Mayor, council swing and miss

Lee's Summit JournalMay 21, 2014 

Lee’s Summit Mayor Randy Rhoads missed a big one last week.

The mayor rarely gets to (or opts to) voice his opinion on matters that come before the city council.

On May 15, he had a chance to stop a conversation that spiraled out of control.

Instead, Rhoads chose otherwise.

As discussions continued about the voter-approved outdoor performance space to be built in downtown Lee’s Summit and how Arnold Hall fits into that mix, Councilman Rob Binney made a motion to direct city staff to start the process of a “request for proposal” for the historic building. This RFP would at least put the word out to interested parties that the city would consider selling the building. During a time of budget crunches at City Hall, that doesn’t sound like a bad idea at all.

Prior to Binney’s motion, City Manager Steve Arbo stood in front of his council and mayor and explicitly told them that there continues to be interest in Arnold Hall from outside sources. That would seem to make an RFP process even more attractive.

Apparently that message and Arbo’s expertise on the matter didn’t matter a bit to four councilmen – Dave Mosby, Allan Gray, Bob Johnson and Derek Holland.

Or, to Randy Rhoads.

Rhoads cast the tie-breaking “no” vote, opening the flood gates to a litany of ill-advised ideas that are in no way what the voters approved in 2013 and couldn’t possibly fit within the $600,000 budget. By the time the discussion ended, we were demolishing Arnold Hall, losing 50-60 parking spaces downtown and vastly expanding the scope of the project.

As one citizen said as they left the meeting, “Our mayor had a chance to hit the ball out of the park. Instead he swung and missed.”

So instead of moving forward with the concept that Hollis+Miller and Land 3 Studio has proposed – and we’ve spent a lot of money on – we’ve sent them back to the drawing board, something that will consume more soft costs. Oh, and we’re going to spend $40,000 or more to demolish Arnold Hall? Where is that money coming from? I would bet it’s eating into the $600,000.

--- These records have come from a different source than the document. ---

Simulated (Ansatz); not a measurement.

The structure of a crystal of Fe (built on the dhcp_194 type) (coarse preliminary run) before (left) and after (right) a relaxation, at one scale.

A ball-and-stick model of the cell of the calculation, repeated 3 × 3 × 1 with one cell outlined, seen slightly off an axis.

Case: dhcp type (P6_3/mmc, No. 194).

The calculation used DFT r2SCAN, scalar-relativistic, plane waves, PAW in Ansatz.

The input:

Who is funding all of this?

Council member Trish Carlyle surmised that doubling the space could double the costs, which were already coming just barely under $600,000 for the original idea.

I am shocked that Councilman Johnson voted against the RFP process and for sending city staff back to expand the project and come back with a cost plan. Johnson watches the city pennies as closely as anyone on the council. If he can tell us a way an expanded project is going to somehow fall under $600,000, we would sure like to see it.

We send this snowball down the hill without seemingly a thought of the financial impact and consideration of what the voters approved.

And the scripted nature of “expanding” the area as it relates to calling on Lee’s Summit Arts Council Chair Syrtiller Kabat to speak in front of council that night was so transparent it seemed like we were watching a sitcom. As far as I remember from LSAC meetings, the group never expressed an interest in this “expanded” vision of the performance space.

I am sure this new plan will come with it some consultants, additional costs and even more politicizing of an issue that should have been decided on by now.

Mayor Rhoads could have stopped all of this. He didn’t.